A shortage of farm finance, reflecting government pressure on growers to sell wheat on the cheap, represents one of the biggest risks of Kazakhstan wheat production – and exports - fulfilling expectations of a sharp rebound.
US Department of Agriculture attaches forecast a revival of nearly 50%, to 14.5m tonnes, in Kazakh wheat production, assuming no repeat of the drought which devastated last year's crop.
Official estimates show spring soil moisture reserves "varying between average and slightly below average", leaving forecasts for the harvest "better than the disastrously dry year of 2010", the attaches said in a report filed from the Kazakh capital of Astana.
The forecast, and estimate of a 40% jump to 7.1m tonnes in the country's wheat exports, were in line with those from Rabobank analysts on Friday after a field trip to the Black Sea agricultural region.
The country typically ranks sixth or seventh among world wheat exporters.
However, the attaches highlighted that Kazakh farmers had not only suffered weak yields last year, but failed to benefit in full from the run up in prices stoked by the dismal Black Sea harvests, after selling grain early to ease a cash flow squeeze.
Attache forecasts for Kazakh wheat, 2011-12, (year on year change)
Area harvested: 13.5m hectares, (-6.9%)
Production: 14.5m tonnes, (+49%)
Exports: 7.1m tonnes, (+42%)
Domestic consumption: 6.8m tonnes, (+17.2%)
Year end stocks: 3.39m tonnes, (+23%)
"Farmers flooded the market with their grain to get cash immediately in order to lower the debt they accumulated for the spring field work.
"Financing grain production will be one of the most serious problems in 2011."
Farmers' cash squeeze had been exacerbated by coercion to sell to the state grain body, the National Company Food Contract Corporation, at prices up to 25% below market to boost government reserves.
"As expected, grain producers tried to avoid selling their products to Food Corporation," the briefing said.
"However, there is evidence to suggest that the local government administrators applied considerable pressure to producers to sell to the Food Corporation."
There was also evidence that the Ministry of Agriculture had "applied considerable pressure to producers to take a loss and sell" to the corporation, whose holding company includes on its board Kazakhstan's deputy prime minister and senior ministry officials.
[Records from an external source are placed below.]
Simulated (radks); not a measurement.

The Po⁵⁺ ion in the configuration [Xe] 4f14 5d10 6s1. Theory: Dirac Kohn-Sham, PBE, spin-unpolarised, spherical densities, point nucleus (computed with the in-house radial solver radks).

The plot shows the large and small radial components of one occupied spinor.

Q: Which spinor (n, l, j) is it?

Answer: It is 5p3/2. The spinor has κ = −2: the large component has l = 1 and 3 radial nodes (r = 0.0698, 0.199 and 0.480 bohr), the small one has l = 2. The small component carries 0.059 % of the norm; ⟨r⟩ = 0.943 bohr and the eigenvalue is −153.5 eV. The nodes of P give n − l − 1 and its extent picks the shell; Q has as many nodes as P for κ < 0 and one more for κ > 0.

Rabobank also forecast a strong recovery, to 11m tonnes, in wheat exports from Ukraine, which is grouped with Kazakhstan and Russia among the Black Sea agricultural states who gained a reputation for cut-price grain exports until last year's weather setbacks forced curbs on shipments.
However, shipments from Russia, historically the region's largest exporter, will remain muted, at 5m tonnes, given setbacks to sowings from a dry autumn and late spring.
"The Black Sea region is unlikely to return as a major wheat exporter in 2011-12," the bank said.
"The region's hangover from last year's drought and increased politically enforced restrictions, in our view, will prevent an influx of low-cost wheat availability to the global market."